Commodities / Gold and Silver 2014 Aug 27, 2014 - 02:52 PM GMT

By: Money_Morning


If you've been watching silver for some time, you know it's been in the doghouse.

After peaking at $49 back in April 2011 the white metal is down 60%, having languished between $19 and $22 for the past two years.

But a confluence of factors is building that make today's silver prices look downright cheap.

Here's how the bull is going to run - and how you can ride it all the way up from here...

The Pattern: Where Gold Goes, Silver Follows

To explain how the precious white metal behaves, I like to use the phrase: silver is like gold - on steroids.

What I mean by that is, when gold starts to move, whether down or up, silver tends to follow its lead. But its losses or gains usually magnify those of gold.

Gold's bull market started back in 2001 from a bottom of $256. It eventually peaked in 2011, turning in a gain of 642%.

Silver bottomed at $4.15 in 2001, than peaked in 2011 at $49, having gained 1,080%. So, from peak to trough, silver's gain was nearly twice that of gold's.

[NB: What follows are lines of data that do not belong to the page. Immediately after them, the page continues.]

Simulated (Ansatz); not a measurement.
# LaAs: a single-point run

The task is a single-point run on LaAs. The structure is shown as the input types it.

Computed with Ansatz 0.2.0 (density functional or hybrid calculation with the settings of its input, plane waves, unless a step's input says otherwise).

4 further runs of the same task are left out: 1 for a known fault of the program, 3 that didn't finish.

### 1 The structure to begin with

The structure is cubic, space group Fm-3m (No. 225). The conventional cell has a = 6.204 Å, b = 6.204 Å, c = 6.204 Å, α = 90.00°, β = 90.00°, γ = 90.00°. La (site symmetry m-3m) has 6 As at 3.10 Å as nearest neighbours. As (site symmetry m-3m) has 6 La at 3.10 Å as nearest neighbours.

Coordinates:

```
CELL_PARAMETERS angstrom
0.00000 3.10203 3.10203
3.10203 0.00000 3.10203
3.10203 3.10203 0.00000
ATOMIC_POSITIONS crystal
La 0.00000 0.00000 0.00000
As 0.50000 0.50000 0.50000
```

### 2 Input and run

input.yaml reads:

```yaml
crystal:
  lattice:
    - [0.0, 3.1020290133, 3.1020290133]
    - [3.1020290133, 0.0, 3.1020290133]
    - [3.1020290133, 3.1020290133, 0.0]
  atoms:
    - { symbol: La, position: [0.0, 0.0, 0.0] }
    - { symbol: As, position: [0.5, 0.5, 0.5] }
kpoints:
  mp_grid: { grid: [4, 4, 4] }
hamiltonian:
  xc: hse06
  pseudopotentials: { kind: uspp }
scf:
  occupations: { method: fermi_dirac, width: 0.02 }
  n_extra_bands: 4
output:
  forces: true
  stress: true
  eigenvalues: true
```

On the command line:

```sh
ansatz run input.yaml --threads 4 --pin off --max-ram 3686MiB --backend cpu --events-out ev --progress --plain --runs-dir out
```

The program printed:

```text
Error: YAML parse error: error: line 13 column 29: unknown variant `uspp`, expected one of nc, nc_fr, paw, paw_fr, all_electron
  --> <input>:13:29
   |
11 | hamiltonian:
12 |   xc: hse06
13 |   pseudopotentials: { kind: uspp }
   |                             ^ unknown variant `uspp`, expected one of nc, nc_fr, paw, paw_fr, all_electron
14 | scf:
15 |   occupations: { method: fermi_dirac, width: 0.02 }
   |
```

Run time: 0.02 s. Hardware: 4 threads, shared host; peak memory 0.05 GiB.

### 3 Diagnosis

That leverage looks very exciting, but investors need to be cautious and recognize that it works both ways.

Since those highs, gold has retreated 32%, while silver's off by 60%. Again, that's a nearly 2:1 magnification that shows these metals are tied together.

These Indicators Are Undeniable: Silver Bull Market Ahead

In order to gauge how silver is priced relative to gold, one useful tool is the gold-to-silver ratio.

We calculate this indicator by simply dividing the gold price by the silver price which, right now, yields about 67. In simple terms, that means right now an ounce of gold will buy roughly 67 ounces of silver.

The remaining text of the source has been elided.